Hi team,
Currently we are facing this issue of queries getting stuck in queued state for even more than 3 hours. Initially we thought that the issue was with the number of workers we have allotted to serve the queries. Recently we have also increased the number of ad_hoc query workers but the problem still seems to persisist. Not able to find exact RCA for same.
Current setup for workers is as follows : environment: PYTHONUNBUFFERED: 0 REDASH_LOG_LEVEL: "INFO" REDASH_REDIS_URL: "redis://redis:6379/0" REDASH_DATABASE_URL: "postgresql://postgres@postgres/postgres" QUEUES: "queries,scheduled_queries,celery" WORKERS_COUNT: 12
While for the ad_hoc queries is as follows : server: <<: *redash-service command: server ports: - "5000:5000" environment: REDASH_WEB_WORKERS: 4 scheduler: <<: *redash-service command: scheduler environment: QUEUES: "celery" WORKERS_COUNT: 1
Currently we have around 568 users using redash to query over snowflake. What exactly is going wrong?
A summary of the issue and the browser/OS environment in which it occurs.
Yes this happens with ad-hoc queries only. Generally everything seems working fine but as the traffic increases. The number of queries inside the queries queue keep on increasing thus leading to all queries in queued state.
We had also flushed the query queue using flushall in redis but again all of the queries were getting queued. [Question]: How can one check the scheduler and decrease the scheduling intervals?(If that can be the issue)
Initially we have increased ad-hoc workers count frrom 2 → 5. Here by increasing the worker count which worker are you referring exactly ? scheduleradhoc_workerRedash_Web_Workers . And what exactly is the impact of increasing the following on performance.
Workers are the processes that execute your queries. If you have many queries waiting in queue that is because no worker is popping them from the queue. In most cases it’s because you have long-running queries that hog the workers. After those long-running queries finish the worker is freed to take the next query and execute it.

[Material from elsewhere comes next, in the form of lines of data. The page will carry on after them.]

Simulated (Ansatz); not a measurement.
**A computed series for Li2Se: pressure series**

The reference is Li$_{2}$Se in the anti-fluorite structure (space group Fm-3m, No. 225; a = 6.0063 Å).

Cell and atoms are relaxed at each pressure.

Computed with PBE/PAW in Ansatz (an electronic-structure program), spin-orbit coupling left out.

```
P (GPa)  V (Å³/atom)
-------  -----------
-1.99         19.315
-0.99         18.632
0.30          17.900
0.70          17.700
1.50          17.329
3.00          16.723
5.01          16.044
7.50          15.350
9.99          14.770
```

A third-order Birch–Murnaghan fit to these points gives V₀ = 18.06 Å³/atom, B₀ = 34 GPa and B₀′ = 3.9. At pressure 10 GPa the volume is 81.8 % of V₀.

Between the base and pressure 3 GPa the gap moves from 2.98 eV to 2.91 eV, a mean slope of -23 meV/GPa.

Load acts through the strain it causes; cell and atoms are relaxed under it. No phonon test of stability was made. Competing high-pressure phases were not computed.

Increasing the number of workers can potentially help. However if you have N long-running queries at a given time then you will need at least N + 1 workers before you’d notice a difference in your ad-hoc executions.
Typically for long-running queries you would prefer to use a scheduled execution because these have their own queue and workers. That way long-running background tasks don’t affect performance of adhoc queries.
@k4s1m Thanks for the useful information.
I had a few major questions related to it which are : Q1 Are you recommending to increase the number of scheduled workers ? Q2 Does increasing the number of scheduled query workers automatically starts serving to long running queries instead of ad_hoc queries? Q3 How can one detect the number of long-running queries.
Given the above points does long running query doesnot flush when we flush other queries from redis. Currently we are automatically killing queries from the snowflake end if the execution time exceeds 5 minutes.
I have experienced this too. Queries go into a black box with no resolution or logs.
Try changing the query a bit and rerunning. Its like the hash that is generated gets stuck somewhere.
@k4s1m , Old thread but I’ve come to this due to facing the same issue. I added the REDASH_ADHOC_QUERY_TIME_LIMIT but doesn’t seem to be killing the adhoc queries. We’re on 8.0.0.b32245. Docker setup.
Restarting everything works but that’s not feasible since issue has been happening quite often lately. Any suggestions?